Through coercion, abuse and imprisonment, as many as 300,000 children across America-particularly girls-are at risk of being trafficked for sex every year. The average age of a girl who is sex trafficked is 13 years old. This number is beyond disturbing and equally shocking is that there are less than 100 beds in the entire country to shelter child trafficking victims rescued by law enforcement.
The plight of child victims of sex trafficking in the United States is a national tragedy that has gone largely ignored for far too long. A ray of hope was that against the odds and against the clock-thanks to a growing movement of advocates shedding light on this dark crime happening in our own backyards-the 111th Congress was finally poised to act to better support and protect our nation's most vulnerable children.
On December 9th, the Senate unanimously passed the Domestic Minor Sex Trafficking Deterrence and Victims Support Act of 2010. This bi-partisan legislation introduced by Senators Wyden (D-OR) and Cornyn (R-TX) sought to provide much needed federal funding to increase young trafficking victim's access to direct support services like shelter and mental health care and increase resources to help diminish demand.
The bill, the first of its kind to deal with young trafficking victims domestically, would have allocated $12 million for the Department of Justice to give competitive grants to six state and local units of government with a multidisciplinary approach toward addressing and combating the sex trafficking of children across the U.S.
After passage in the Senate, the bill moved over to the House where an almost identical bill was introduced by Representatives Maloney (D-NY) and Smith (R-NJ). After thousands of calls to members of the House, the House of Representatives passed the Senate version with minor amendments on December 21st.

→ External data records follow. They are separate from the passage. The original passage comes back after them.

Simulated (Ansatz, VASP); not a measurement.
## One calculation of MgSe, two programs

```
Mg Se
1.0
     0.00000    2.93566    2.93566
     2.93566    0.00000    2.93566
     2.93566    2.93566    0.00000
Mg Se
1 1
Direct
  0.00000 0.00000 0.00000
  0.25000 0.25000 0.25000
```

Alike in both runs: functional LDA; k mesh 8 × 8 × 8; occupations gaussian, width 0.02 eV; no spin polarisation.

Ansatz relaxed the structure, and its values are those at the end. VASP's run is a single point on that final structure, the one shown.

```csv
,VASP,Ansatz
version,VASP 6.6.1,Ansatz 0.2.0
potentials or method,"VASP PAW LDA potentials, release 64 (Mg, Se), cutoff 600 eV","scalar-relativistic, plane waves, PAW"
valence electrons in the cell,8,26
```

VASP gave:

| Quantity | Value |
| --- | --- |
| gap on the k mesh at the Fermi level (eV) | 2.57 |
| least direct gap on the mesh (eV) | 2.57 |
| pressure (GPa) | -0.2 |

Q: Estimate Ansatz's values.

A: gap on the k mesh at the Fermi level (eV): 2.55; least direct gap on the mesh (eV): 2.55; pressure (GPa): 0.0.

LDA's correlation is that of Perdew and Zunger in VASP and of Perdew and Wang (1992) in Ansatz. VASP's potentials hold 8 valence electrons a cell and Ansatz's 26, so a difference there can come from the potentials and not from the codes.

On the last day of the session, the bill returned to the Senate. The democratic leadership was intent on "hotlining" the bill to bring it to a vote before members went home for the holidays but one lone Senator blocked passage.
That Senator is Senator Jeffrey Sessions of Alabama.
Because of Senator Sessions' political stance, a major opportunity for advancing human rights for child trafficking victims was lost. For yet another year, those most vulnerable to the scourge of sex trafficking within the United States-adolescent girls-will suffer unimaginable physical and mental abuse because local law enforcement does not have adequate tools, safe shelter is not available, and restorative care is out a reach. What a travesty. As people of goodwill during this holiday season, we should be outraged. We must let Senator Sessions and all of our elected officials know that their actions and non-actions have real and dire consequences.
Without the Domestic Minor Sex Trafficking Deterrence and Victim Support Act on the books, the thousands of girls trafficked for sex every day across America will continue being trapped in a cycle of abuse that no child should ever know.
Let's pledge now that in the new year, we will send a clear message to the 112th Congress to take a strong stance and insure that child sex trafficking victims are provided the support and protection they need to have a future, not a past.
There are up to 300,000 children who are depending on our tenacity.